My mom wants everyone to know, and asked me to please spread the word, that I am not the obnoxious, braggy person I appear to be when I talk about a day spent in Soho getting pampered for no apparent reason or when I talk about a night spent at a black tie charity event, eating jumbo shrimp, following my friend L around as she networked, stars in my eyes at the opulence around me.
I have to admit that I was annoyed when my mom wrote me an email that she didn’t like how I was presenting myself. I said, Mom, this is not all that I write about. This is me writing about what I did on specific days. I asked her if she would please rewrite the Saturday Night blog for me in a way that made me seem less braggy and less impressed with the whole affluent social scene. She never did. But on a phone call she suggested that perhaps I might have brought some cynicism to my post, perhaps some social criticism. The trouble is that I didn’t feel cynical or critical of what I saw that night. I told it like it was.
Nevertheless, I was happy to spend a day today doing things that are quite unlike what I did last Friday (when I got my hair cut and styled at Devachan, ate Frisee aux Lardons at Balthazar and then pranced around to the sample sales with E) because now I get to write about them here and make my mama proud.

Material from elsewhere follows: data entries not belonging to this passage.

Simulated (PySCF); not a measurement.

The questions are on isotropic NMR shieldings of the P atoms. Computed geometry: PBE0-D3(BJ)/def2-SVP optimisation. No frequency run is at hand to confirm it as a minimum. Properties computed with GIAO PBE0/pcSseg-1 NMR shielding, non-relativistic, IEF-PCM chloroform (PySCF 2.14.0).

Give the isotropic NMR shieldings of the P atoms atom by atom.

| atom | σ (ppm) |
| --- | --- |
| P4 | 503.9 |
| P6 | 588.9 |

This morning, I woke up, put on a pair of yoga pants and a tank top, covered up with an old long-sleeved T-shirt and a Lands End vest and walked my kids to school, after which I took Lewis out for a nice long walk and then put together a playlist for my lunchtime class at Yoga Sutra. At 11:30, I walked over to the 6 (the subway line that is nearest to me), descended the long staircase, stood online to purchase a new MetroCard and boarded a smelly, crowded subway car. A woman in tattered clothing who smelled like she hadn’t bathed in, well, ever, walked through the car selling batteries and other strange items I can’t imagine needing or wanting while riding the subway. I gave her no money because I firmly believe that panhandling should be discouraged in closed quarters, and I silently fumed at the people who rewarded her intrusion into our space. Ooops. I should delete that last sentence. But, I can’t! I just can’t.
The subway stopped somewhere between 59th Street and 51st Street. Usually when the train stops, there is absolutely no explanation as to why, or else, there is some completely incoherent explanation (think: Charlie Brown’s teacher). Today was no different. Why should it be? Finally, the train got moving, and I barely made it to Yoga Sutra in time to teach my class. Still, class was nice. Most of the time, it’s purely improv for me, and today was a nice smooth flow. I used to plan all of my classes, from the first to the last breath. I used to chart them out and draw little stick figures and then I would memorize it all. It got a bit tedious. I will probably plan the Yoga-lates class I am teaching next week at a gym. But that’s only because I’ve never taught a Yoga-lates class before. And if anyone has any suggestions, please, please send them my way.
After teaching, I decided against practicing because I am planning on practicing tomorrow, and it’s only been two weeks since I started practicing regularly, and I don’t want to push it. Instead, I decided to grab some lunch. And this is the most delightful part for me because it stands in such sharp contrast to my lunch last week.
Instead of Balthazar at the bar, I wandered into Pret a Manger, a ready-made sandwich chain, picked up a delicious veggie sandwich (sprouts, avocado and shaved parmesan cheese on seven grain bread) and a Diet Coke, and sat at the counter across from the Ladies’ Room. In all honesty, the sandwich was way better than the salad I had last week.
Took the subway home, went food shopping in Harlem at the gigantic and awesome Fairway Supermarket and then took Lewis out for an even longer walk, up the East River and across the bridge to Ward’s Island, home of the kiddie baseball league and an institution for the criminally insane, and then to Randall’s Island, occasional home of Cirque de Soleil, and permanent home of the Icahn track and field stadium as well as the Randall’s Island Golf Center, which is really just a Mini-Golf course, a Driving range and a couple of batting cages.
The walk home was excruciating. I should have thought of that before I walked so far from home.
Picked the kids up from school, put on an apron, grated three cups of russett potatoes and half an onion and made some potatoe latkes (you can call them “latkees” if you want to sound like you’re from the shtetl), roasted a chicken, and together with my kids and the Husband, lit the Hanukah candles, said the three “First Night” blessings over the candles and contemplated the miracle of the lights.
We told our kids to contemplate miracles in general. But I don’t think that they see miracles the same way we do. They think in terms of the miracle of the Game Boy DS and the miracle of the Topps 2006 Major League Baseball Collection. I didn’t think to enlighten them about the miracle of the food on the table, the miracle of the roof over our heads or the miracle of health care when you need it. I think in time they will pick that stuff up on their own. And until then, I consider their innocence its own miracle.